Again, the country has never been asked.
Is Great Britain any less a nation than Scotland, Wales or England? Does Great Britain not have a clear identity – clear enough to this writer at least as will be discussed later – with a long (300 years is a reasonable chunk of time) and reasonably distinguished history?
Great Britain is a nation. Other identities – English, Welsh, Scottish, Jewish, Muslim, Sikh etc. can proudly co-exist and thrive alongside. With independence, the identities are asked to compete and voters to decide on which identity should prevail; creating division and antagonism.
Self-determination should apply as much to Great Britain as any of its constituent parts.
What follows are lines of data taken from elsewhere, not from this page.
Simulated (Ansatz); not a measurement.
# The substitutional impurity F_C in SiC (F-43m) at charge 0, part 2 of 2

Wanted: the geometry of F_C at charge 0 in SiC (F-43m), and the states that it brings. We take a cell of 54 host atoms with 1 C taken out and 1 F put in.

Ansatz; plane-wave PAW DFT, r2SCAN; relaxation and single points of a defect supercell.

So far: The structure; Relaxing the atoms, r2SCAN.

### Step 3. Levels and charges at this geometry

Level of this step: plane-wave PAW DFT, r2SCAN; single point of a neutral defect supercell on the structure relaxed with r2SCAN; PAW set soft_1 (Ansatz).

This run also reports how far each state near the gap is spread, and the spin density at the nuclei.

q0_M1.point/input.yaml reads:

The fact remains that the UK Parliament delegated powers for an independence referendum to the Scottish Parliament but, unlike devolution, the only MPs who could claim to have a mandate on this great constitutional issue were six Scottish Nationalists. So, is it fair on voters that neither side is prepared to admit that, whilst technically legal, the referendum itself may not have been valid?
No matter how well intentioned, Westminster made a critical constitutional decision without the electorate’s consent. It is a shame that MPs didn’t feel they could trust their constituents and seek a mandate for the greatest constitutional question in 300 years.
We don’t have a written constitution as we have always relied on the good sense of the people and our elected representatives. Whilst we can have every confidence in the former, we are now less sure about the latter. The humble thing to do would be for Parliament to apologise to the electorate.
Democracy and Great Britain are both at risk of having been holed below the water line. Parliament may have come to the right decision in authorising the referendum, but they did so by taking the rest of the country for granted. They cut out the middle man.
For the sake of our democracy and the future harmony within Great Britain, it is the duty of every voter to insist on a satisfactory answer from his or her MP to the following question:
“On what authority did you vote on the future of Great Britain?”
Let us hope they have the humility and courage to answer.